Tuesday, June 10, 2008

City seeks uses for industrial plot


A chunk of city-owned land in Santa Barbara’s industrial zone could get a much-needed facelift after officials formally opened it up to project proposals.
The 2.4-acre plot at 125 S. Calle Cesar Chavez has been sitting relatively vacant since the city’s Redevelopment Agency purchased it for $2.87 million in 2001. Now city leaders hope to attract a creative and functional use for the land that will serve the community.

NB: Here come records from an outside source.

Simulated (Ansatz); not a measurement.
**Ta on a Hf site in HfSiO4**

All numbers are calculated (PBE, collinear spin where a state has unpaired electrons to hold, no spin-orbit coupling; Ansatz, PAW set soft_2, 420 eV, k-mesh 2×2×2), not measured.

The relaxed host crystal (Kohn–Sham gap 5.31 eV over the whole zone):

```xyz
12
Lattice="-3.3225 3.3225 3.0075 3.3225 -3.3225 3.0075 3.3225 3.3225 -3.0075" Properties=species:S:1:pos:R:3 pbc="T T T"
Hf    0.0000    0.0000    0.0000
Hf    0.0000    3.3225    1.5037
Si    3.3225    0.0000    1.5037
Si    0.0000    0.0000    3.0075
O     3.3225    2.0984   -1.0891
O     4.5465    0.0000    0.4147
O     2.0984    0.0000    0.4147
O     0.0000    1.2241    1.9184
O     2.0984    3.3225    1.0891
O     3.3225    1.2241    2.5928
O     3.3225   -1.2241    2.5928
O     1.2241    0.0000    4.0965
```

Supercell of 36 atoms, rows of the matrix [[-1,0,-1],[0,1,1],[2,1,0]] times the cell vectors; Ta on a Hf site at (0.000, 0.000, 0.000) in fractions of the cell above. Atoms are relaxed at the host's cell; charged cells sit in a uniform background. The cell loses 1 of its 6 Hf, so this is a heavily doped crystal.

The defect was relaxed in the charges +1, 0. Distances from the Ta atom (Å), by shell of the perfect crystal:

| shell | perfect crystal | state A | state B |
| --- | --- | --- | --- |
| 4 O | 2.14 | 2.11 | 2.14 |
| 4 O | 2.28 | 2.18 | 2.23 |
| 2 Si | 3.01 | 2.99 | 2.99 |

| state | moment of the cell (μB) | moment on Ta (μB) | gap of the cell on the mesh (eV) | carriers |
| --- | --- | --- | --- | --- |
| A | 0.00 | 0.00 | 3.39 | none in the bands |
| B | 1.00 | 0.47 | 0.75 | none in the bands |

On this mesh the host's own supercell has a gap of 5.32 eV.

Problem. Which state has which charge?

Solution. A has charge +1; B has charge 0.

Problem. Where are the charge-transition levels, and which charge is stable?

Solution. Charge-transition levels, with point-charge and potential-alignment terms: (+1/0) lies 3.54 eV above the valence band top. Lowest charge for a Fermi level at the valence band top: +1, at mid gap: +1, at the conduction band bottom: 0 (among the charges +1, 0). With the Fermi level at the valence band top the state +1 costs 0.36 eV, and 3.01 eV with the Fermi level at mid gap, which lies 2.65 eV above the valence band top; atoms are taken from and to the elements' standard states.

“This has sort of been hanging fire out there since, oh gosh, since I’ve been here,” Councilmember Iya Falcone said. “…I see a lot of potential.”
The City Council voted unanimously to open up the formal “request for proposals” process on Tuesday.
They shouldn’t have too much trouble bringing in a slew of viable options; informal suggestions for the land have been coming in since the city bought the land.
Propositions have included relocating the school districts’ maintenance and operations facility from Garden and Ortega streets or converting the land into a swath of landscaped open space, a farmer’s market, or overnight RV parking.
And while there is a clear preference for nonprofits and public agencies, the call for suggestions is open to all comers. They’ll just have to meet a few limitations.
Those restrictions include maintaining 20 parking spaces for staff of Casa Esperanza, the homeless shelter on Cacique Street, and building a 16-foot pedestrian and bike pathway across the property to connect Calle Cesar Chavez to Cacique Street.
“That’s something that’s been long-sought by the neighbors,” Councilmember Grant House said of the multi-use pathway, characterizing it as a high priority.
He also asked staff to look into whether Casa Esperanza uses the 20 parking spaces or if that figure could be reduced if not needed.
Other issues include working around a buffer for a drainage channel in the southwest corner, meeting green building standards, and ensuring any structures are compatible with their surroundings.
“Aesthetics are obviously of the utmost importance for this,” RDA Supervisor Brian Bosse said, noting the site is a gateway of sorts — located along the rail corridor and across the tracks from Fess Parker’s Doubletree Resort.
Previously part of a larger chunk of land held by Union Pacific Railroad Company, the plot has been utilized mainly for industrial uses, including bulk oil storage and distribution. As a result, soil remediation should be expected with any project.
Residential uses are not permitted on the site due to its light industrial zoning. Other than that, the path is wide open for suggestions.
“We are leaving it up to them to come to us if they can meet those criteria,” Redevelopment Specialist Renee Brooke said.
However, Falcone issued a self-described clarion call to the school board and Superintendent Dr. Brian Sarvis to make a proposal — possibly a trade school for local teens.
“This is a prime opportunity,” she said.
Dr. Sarvis confirmed the school board is intrigued by the potential of shifting its maintenance and operations facility to that plot of land.
“We’re very interested. We’ll be talking about it later tonight,” he said, referring to the school board’s Tuesday meeting. “…We’ll probably express extreme interest in that property.”
He said if the maintenance facility is shifted from its current location at Garden and Ortega streets, that land could be used for a number of possible uses, such as a new elementary school if population growth demands one in future years.
“We would probably build a school-type facility on this property,” Dr. Sarvis said.
City officials plan to release the request for proposals on June 18, hold a pre-submittal conference on July 8 to answer questions, and set an August 21 deadline for formal proposals. Authorities could select a project and start the development process by October.